1922 Encyclopædia Britannica/Fisher, Irving
FISHER, IRVING (1867-), American economist, was born at Saugerties, N.Y., Feb. 27 1867. He studied at Yale (A.B. 1888), Berlin, and Paris. He at first taught mathematics at Yale; but in 1895 was made assistant professor of political economy, and in 1898 professor. He was editor of the Yale Review, 1896-1910. He served as chairman of many commissions dealing with public health, prohibition, and labour. An authority on money inflation, he proposed that the purchasing power of the dollar be stabilized (see Dollar Stabilization). His plan was to replace coined gold dollars by “gold bullion dollar certificates” which should command such weight of gold bullion as might legally be declared to constitute a dollar at that particular time. The weight of this ideal gold dollar would be adjusted at intervals in accordance with its power to purchase commodities as shown by the “index number” of prices.

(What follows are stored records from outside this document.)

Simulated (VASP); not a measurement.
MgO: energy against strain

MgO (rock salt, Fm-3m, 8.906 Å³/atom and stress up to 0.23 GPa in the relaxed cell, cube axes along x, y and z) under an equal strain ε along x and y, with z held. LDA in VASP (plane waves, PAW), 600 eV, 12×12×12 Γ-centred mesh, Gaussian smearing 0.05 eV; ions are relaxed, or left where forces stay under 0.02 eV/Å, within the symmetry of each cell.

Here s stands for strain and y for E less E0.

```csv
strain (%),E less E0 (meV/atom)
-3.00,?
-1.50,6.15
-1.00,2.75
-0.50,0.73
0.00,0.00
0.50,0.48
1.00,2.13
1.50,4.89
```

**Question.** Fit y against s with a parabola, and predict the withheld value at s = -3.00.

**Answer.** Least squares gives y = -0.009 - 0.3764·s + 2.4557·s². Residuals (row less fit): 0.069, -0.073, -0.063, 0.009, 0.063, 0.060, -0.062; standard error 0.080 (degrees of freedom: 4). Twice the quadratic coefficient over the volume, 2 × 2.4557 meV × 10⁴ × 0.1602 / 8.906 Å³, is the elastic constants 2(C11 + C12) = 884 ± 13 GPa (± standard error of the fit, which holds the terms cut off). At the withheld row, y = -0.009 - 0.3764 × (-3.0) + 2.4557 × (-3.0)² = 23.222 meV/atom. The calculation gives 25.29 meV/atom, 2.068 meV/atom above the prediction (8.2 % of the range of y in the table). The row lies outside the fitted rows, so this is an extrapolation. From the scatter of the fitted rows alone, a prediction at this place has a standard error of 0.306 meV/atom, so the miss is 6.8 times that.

His writings include: Mathematical Investigations in the Theory of Value and Prices (1892); Elements of Geometry (with A. W. Phillips, 1896); A Brief Introduction to the Infinitesimal Calculus (1897); The Nature of Capital and Income (1906); The Rate of Interest (1907); National Vitality (1909); The Purchasing Power of Money (1911); Elementary Principles of Economics (1913); Why is the Dollar Shrinking? (1914) and Stabilizing the Dollar (1919).